Executing the program will generate the following output:

Output.1

a [11111111111111111111111110101010] = -86, b [11110000] = 240, c [10011001] = 153, d [101110111011] = 3003

Underscore Literals

To improve readability of numeric literals in the code, one can use underscores between digits to separate a group of digits.

The following is the example that demonstrates the use of underscore literals:

Listing.2

/*
 * 
 * Name:   Sample02
 * 
 * Author: Bhaskar S
 * 
 * Date:   03/29/2014
 * 
 */

package com.polarsparc.java7;

public class Sample02 {
    public static void main(String[] args) {
        // Underscore Literals
        byte a = (byte) 0b1010_0101;
        short b = (short) 1_234;
        int c = 12_345;
        long d = 123_456L;
        float e =     1.23_45F;
        System.out.printf("a = %d, b = %d, c = %d, d = %d, e = %g\n", a, b, c, d, e);
    }
}

Executing the program will generate the following output:

Output.2

a = -91, b = 1234, c = 12345, d = 123456, e = 1.23450

Diamond Operator

One can minimize extra typing of the type arguments (that was required in the earlier versions of Java) to invoke the constructor of a generic class with an empty type parameter <>. The Java the compiler will infer the type arguments from the context.

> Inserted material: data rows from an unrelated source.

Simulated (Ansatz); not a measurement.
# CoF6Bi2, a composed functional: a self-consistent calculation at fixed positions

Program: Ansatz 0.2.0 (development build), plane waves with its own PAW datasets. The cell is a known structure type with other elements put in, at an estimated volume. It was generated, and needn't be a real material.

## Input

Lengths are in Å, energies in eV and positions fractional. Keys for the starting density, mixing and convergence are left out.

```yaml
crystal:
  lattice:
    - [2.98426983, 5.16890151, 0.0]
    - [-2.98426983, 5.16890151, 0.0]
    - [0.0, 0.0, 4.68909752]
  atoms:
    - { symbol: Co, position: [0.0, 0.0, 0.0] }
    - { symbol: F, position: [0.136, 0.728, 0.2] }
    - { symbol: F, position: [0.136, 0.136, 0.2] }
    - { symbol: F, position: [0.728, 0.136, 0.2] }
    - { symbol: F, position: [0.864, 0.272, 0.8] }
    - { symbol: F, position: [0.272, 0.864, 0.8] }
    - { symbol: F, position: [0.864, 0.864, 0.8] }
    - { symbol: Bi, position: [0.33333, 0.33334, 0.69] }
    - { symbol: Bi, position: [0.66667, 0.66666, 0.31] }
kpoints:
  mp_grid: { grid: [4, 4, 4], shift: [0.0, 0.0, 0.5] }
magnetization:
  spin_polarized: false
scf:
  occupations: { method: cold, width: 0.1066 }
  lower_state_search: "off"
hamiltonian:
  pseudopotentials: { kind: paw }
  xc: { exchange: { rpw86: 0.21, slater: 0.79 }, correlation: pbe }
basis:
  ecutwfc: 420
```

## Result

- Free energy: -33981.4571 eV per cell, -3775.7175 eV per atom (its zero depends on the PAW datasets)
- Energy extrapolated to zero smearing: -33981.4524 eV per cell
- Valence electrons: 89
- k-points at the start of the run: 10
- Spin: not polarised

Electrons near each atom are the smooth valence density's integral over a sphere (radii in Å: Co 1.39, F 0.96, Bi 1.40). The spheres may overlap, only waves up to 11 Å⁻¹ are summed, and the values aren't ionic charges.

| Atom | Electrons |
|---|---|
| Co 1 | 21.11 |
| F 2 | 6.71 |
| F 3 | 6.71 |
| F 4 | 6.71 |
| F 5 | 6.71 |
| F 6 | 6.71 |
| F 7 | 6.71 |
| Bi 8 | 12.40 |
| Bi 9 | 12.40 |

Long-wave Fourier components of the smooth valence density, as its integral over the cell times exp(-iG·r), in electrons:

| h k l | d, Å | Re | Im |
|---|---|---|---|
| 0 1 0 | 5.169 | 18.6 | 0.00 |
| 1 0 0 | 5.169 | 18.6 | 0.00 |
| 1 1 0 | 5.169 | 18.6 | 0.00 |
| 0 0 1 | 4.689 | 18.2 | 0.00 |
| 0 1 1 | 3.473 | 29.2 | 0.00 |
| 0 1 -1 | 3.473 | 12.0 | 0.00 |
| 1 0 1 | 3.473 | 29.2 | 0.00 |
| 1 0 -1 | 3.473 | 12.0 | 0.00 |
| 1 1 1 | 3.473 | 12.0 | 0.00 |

The following is the example that demonstrates the use of the diamond operator:

Listing.3

/*
 * 
 * Name:   Sample03
 * 
 * Author: Bhaskar S
 * 
 * Date:   03/29/2014
 * 
 */

package com.polarsparc.java7;

import java.util.ArrayList;
import java.util.Arrays;
import java.util.List;

public class Sample03 {
    public static void main(String[] args) {
        // Diamond operator <>
        List<String> list = new ArrayList<>();
        list.addAll(Arrays.asList("One", "Two", "Three"));
        System.out.printf("list = %s\n", list);
    }
}

Executing the program will generate the following output:

Output.3

list = [One, Two, Three]

Strings with Switch

The switch statement now supports the use of Java String object in its expression. The switch statement compares the String object from its expression with each of the case values using the String.equals() method which is case sensitive.

The following is the example that demonstrates the use of Java String in the switch statement:

Listing.4

/*
 * 
 * Name:   Sample04
 * 
 * Author: Bhaskar S
 * 
 * Date:   03/29/2014
 * 
 */

package com.polarsparc.java7;

public class Sample04 {
    public static void main(String[] args) {
        final String ONE = "one";
        final String TWO = "two";
        final String SIX = "six";
        
        String s = "two";
        
        // Enhanced Switch
        switch (s) {
            case ONE:
                System.out.printf("ONE\n");
                break;
            case TWO:
                System.out.printf("TWO\n");
                break;
            case SIX:
                System.out.printf("SIX\n");
                break;
            default:
                System.out.printf("*NONE*\n");
                break;
        }
    }
}

Executing the program will generate the following output:

Output.4

TWO

Try with Resources

In the earlier versions of Java, if we had to work with file, network or database resources, we would open the resource within the try block, handle any exceptions in the catch block and close the resource in the finally block.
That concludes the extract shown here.